Postponed to the next day in case of bad weather
Roman Theater
Duration : 1h50
Choreography Jean-Christophe Maillot
Music Sergei Prokofiev
Set Design Ernest Pignon-Ernest
Costumes Jérôme Kaplan
Lighting Dominique Drillot
World premiere by Les Ballets de Monte-Carlo: April 3, 1999, at the Salle Garnier, Opéra de Monte-Carlo
Jean-Christophe Maillot offers a moving reflection on how the memory of those who have passed shapes the future of those who remain. From the moment the curtain rises, Cinderella appears holding in her hands the white dress of her late mother. Within this blended family, mourning becomes impossible, for the memory of the deceased is rendered taboo by those who have taken her place. Yet the choreographer imagined a stepmother and stepsisters quite unlike those one might expect. Here, there is no embittered matron nor stepsisters as ugly as they are foolish. All three are manipulative predators who use their sensuality to obtain whatever they desire.
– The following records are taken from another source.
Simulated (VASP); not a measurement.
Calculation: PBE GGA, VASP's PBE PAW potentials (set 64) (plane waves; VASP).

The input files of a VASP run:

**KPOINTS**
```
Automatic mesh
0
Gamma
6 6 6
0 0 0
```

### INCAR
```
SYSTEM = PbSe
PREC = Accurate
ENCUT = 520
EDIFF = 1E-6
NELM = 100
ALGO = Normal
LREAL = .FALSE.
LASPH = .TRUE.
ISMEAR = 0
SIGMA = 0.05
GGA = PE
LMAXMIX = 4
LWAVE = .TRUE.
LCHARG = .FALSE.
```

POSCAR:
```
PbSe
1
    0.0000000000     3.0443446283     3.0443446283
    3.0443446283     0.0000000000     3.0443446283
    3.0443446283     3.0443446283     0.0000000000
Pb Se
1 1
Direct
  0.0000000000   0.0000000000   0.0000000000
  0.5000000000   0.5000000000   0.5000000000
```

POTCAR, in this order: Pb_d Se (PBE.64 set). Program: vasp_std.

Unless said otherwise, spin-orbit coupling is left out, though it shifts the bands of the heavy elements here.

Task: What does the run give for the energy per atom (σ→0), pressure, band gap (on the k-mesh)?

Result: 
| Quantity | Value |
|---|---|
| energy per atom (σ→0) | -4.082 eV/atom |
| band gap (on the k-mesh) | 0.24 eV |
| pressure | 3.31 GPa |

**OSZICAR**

A single character serves as a counterpoint: the Fairy, a luminous evocation of Cinderella’s mother, who helps her navigate the pitfalls of the artificial world she is entering. Beyond its meditation on grief, Cinderella also offers a humorous and ferocious portrait of a society awash in artifice, where the pursuit of pleasure robs those who indulge in it of their sense of reality. Distraction, idleness, and boredom stand in stark contrast to Cinderella, whose bare foot becomes the ballet’s symbolic focus. It represents not only the young girl’s simplicity and purity, but also that essential part of the body without which dance cannot exist.